Fowler, who apologized to Jackson's family after entering the plea Monday, said he didn't mean to kill anyone that night in 1965.

"I was coming over here to save lives. I didn't mean to take lives. I wish I could redo it," he said.

Defense attorney George Beck said Fowler agreed to plead guilty to the reduced charge because he was concerned he couldn't get a fair trial in Perry County and his health is poor.

"He wants to put it behind him," he said. "It puts to rest a long chapter of civil rights history here in Perry County."

The district attorney recommended the plea to the family. He said he wanted Fowler to acknowledge what he did, apologize to the family and serve some time behind bars.

"This is almost like a death sentence for him at his age," he said.

But Jackson's daughter, Cordelia Billingsley, said, "This is supposed to be closure, but there will never be closure."

Fowler could have received a maximum sentence of one year. He will be on probation for six months after serving six months in jail.

Some of those who were in Marion on the night of the shooting are dead, as are two FBI agents who originally investigated Jackson's death.

News reporters were also beaten and cameras destroyed during the melee, with no pictures left of what happened.

The shooting galvanized civil rights activists who had not been getting any national media attention in their efforts to register blacks to vote in Selma, said Taylor Branch, the Pulitzer-Prize winning author of "Parting the Waters" and other books about the civil rights movement.

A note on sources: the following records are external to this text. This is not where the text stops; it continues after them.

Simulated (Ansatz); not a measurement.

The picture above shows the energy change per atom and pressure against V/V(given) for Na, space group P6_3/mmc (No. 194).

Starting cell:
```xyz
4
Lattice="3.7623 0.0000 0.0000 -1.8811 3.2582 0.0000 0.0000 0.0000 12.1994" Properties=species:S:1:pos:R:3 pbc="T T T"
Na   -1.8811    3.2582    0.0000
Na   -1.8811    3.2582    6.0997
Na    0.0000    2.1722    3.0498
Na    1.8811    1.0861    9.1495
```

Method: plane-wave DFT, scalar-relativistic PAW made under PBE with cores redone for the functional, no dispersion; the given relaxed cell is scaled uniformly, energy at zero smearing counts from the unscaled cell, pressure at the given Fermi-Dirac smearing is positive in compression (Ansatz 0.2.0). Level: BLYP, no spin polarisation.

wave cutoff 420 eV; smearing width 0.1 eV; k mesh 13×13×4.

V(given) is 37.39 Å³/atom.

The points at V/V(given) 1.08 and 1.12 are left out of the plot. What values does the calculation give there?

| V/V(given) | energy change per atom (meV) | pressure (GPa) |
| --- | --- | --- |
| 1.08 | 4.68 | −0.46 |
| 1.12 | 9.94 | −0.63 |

National news coverage of the attack, including images of terrified marchers being beaten amid clouds of tear gas, made Selma the center of the civil rights movement. King, who was not present on Bloody Sunday, arrived to lead a weeklong Selma-to-Montgomery march later in the month.

Those events prompted Congress to pass the Voting Rights Act of 1965, which transformed the political makeup of the South by ending various segregationist practices that prevented blacks from voting.